The labour welfare department of Assam has set up a minimum wages advisory board in a bid to fix the minimum wages of daily-wage labourers employed in the state’s tea gardens. This is a departure from earlier practice, where minimum wages were decided on the basis of bilateral discussions between tea garden owners and a labour union, represented by the Congress-affiliated Assam Chah Majdoor Sangha.
With an annual production of over a million tonnes, Assam accounts for more than half of India’s tea output. According to state government data, the state’s tea industry, in spite of exacerbating pressures, provides average daily employment to almost 7 lakh people. As things stand currently, these daily wage labourers earn a minimum of Rs 137 in cash for each day of their labour in addition to other benefits. The Plantation Labour Act, 1951 regulates the wages of tea-garden workers, their duty hours and the amenities the tea gardens are supposed to provide them.

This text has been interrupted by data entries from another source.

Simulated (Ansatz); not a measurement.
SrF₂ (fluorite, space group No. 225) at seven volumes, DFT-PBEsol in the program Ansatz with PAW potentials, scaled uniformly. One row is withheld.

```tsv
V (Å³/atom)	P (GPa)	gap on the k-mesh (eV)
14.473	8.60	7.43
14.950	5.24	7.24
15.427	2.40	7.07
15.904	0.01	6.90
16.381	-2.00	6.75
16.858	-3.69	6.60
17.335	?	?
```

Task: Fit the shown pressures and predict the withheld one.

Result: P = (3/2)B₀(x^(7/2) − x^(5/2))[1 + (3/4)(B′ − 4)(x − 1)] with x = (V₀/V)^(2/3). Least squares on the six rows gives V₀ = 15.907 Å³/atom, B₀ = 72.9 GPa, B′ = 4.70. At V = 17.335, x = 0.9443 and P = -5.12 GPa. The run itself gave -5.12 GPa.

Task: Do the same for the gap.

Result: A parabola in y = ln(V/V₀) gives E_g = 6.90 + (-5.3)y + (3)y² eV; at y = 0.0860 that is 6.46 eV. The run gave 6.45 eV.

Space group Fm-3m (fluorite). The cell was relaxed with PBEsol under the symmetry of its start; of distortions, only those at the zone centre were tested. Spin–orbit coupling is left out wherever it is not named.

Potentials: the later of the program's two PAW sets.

Minimum wage lower than state-mandated amount
Although the state-mandated minimum daily wage for unskilled labourers in Assam is Rs 250, the tea garden owners’ collective, the Consultative Committee of Planters Association, has so far strongly resisted any intervention on the government’s part to increase the minimum wage. In July 2015, when the state government issued a draft notification to hike the cash component of the minimum wage from the existing Rs 115 to Rs 143.50, the Consultative Committee of Planters Association approached the Gauhati High Court and managed to get a stay on the proposal.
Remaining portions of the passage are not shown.